# SCALABLE RATE-DISTORTION-COMPUTATION HARDWARE ACCELERATOR FOR MCTF AND ME

Yi-Hau Chen, Ching-Yeh Chen, Chih-Chi Cheng, Liang-Gee Chen

DSP/IC Design Lab.,

Graduate Institute of Electronics Engineering, National Taiwan University, Taipei, Taiwan Email: {ttchen, cychen, ccc, lgchen}@video.ee.ntu.edu.tw

# ABSTRACT

Motion-Compensated Temporal Filtering (MCTF) is an innovative prediction scheme for video coding and the core technology of scalable extension of H.264/AVC. The first MCTF and ME hardware work is in this paper. The proposed hardware not only can support the various coding schemes in JSVM and H.264 but also can adapt itself to provide rate-distortion-computation scalability. With the frame-level searching range data reuse and frame-interleaved MB pipelining scheme, external memory bandwidth are reduced 33%, and 10 Kbits buffer are saved. The proposed MCTF/ME hardware is of 350K gate counts and 30KB internal buffer, which can perform four-level MCTF or H.264 P-/B-frames at CIF Format.

## 1. INTRODUCTION

In recent years, the open-loop MCTF prediction scheme has been widely developed to achieve efficient scalable video coding. The main concept of MCTF is to perform discrete wavelet transformation in the temporal direction. For more details, please refer to [1]. MPEG has identified a set of applications that require scalable and reliable coding technologies. Currently, the scalable extension of H.264/AVC with MCTF is adopted as Joint Scalable Video Model (JSVM) 2.0 [2]. The lifting-based MCTF scheme is the core technology to provide scalable video coding. The MCTF can not only provide a variety of efficient scalabilities because its open-loop structure can prevent traditional drift problems but also improve the compression efficiency compared to H.264/AVC.

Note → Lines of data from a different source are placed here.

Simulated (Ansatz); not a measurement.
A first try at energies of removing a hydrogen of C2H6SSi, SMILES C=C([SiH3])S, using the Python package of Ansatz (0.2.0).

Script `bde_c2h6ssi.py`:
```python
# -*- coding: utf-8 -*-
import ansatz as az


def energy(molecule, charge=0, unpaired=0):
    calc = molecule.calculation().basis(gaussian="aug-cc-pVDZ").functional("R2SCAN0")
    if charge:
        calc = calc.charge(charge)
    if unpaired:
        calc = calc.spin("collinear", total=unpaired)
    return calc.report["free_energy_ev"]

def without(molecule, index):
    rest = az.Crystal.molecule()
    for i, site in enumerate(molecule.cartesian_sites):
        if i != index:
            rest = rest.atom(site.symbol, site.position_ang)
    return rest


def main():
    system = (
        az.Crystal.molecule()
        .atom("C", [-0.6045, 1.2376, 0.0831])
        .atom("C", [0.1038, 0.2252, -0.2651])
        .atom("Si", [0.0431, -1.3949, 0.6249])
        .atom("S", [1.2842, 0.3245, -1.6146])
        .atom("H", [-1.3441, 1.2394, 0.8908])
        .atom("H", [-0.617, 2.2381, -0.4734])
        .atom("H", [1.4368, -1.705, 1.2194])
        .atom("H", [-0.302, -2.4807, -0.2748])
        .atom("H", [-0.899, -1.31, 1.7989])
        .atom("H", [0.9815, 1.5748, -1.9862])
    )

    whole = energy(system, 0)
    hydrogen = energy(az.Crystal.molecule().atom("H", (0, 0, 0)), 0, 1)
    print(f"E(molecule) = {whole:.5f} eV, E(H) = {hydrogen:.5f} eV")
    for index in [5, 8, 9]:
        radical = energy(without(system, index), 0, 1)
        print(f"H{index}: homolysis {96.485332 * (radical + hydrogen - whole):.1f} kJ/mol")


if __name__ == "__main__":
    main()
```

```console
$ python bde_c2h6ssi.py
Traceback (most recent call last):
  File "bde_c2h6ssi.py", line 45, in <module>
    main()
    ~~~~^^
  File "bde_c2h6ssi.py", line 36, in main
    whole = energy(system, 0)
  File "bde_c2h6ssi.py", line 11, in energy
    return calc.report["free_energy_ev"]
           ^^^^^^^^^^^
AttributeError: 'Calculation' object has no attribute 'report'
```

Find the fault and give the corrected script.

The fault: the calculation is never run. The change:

In a system-on-chip (SoC) design, system resources including system memory bandwidth and battery power are shared by integrated modules, like video coder, audio processor, and communication system. These integrated modules may be executed at the same time, and it makes the available system resources dynamic. If a ratedistortion-computation (R-D-C) video core which can provide the best rate-distortion performance under differenct available resources is integrated into SoC, the system can execute this video core regardless of the available system resource. For example, once the available system memory bandwidth or processing time is short, the R-D-C video core can adpat itself to meet the constraints of system resources. In this paper, we propose the first combined MCTF/ME core and utilize the relation between MCTF and ME to provide various R-D-C points.

In our previous work [3], the VLSI architecture of MCTF and the usage of system resources are analyzed. In this paper, we discuss the strategies for combining traditional closed-loop ME and openloop MCTF and evaluate the impact on hardware cost. Since MCTF



**Fig. 1.** The 5/3 MCTF scheme.  $MV_{P_L}$  and  $MV_{P_R}$  represent the motion vectors from the left and right neighbor frames for the prediction stage, respectively, and so present  $MV_{U_L}$  and  $MV_{U_R}$  for the update stage. The light gray frames (H) are the highpass frames, and the heavt gray frames (L) are the lowpass frames.

scheme induces high external memory bandwidth (EMB), the framelevel searching range (SR) data reuse scheme is adopted to reduce EMB. Besides, we propose a frame-interleaved macroblock(MB)pipelining scheme to save hardware area, and the design strategies for update stage are also introduced. About 33% EMB and 10 Kbits buffer can be saved. The proposed scalable R-D-C MCTF/ME hardware is of 350K gate counts and 30KB internal buffer while supporting all JSVM and H.264/AVC coding schemes. Its processing ability is CIF Format with SR: [-32, 32) for four level MCTF or H.264 P-/B-frames.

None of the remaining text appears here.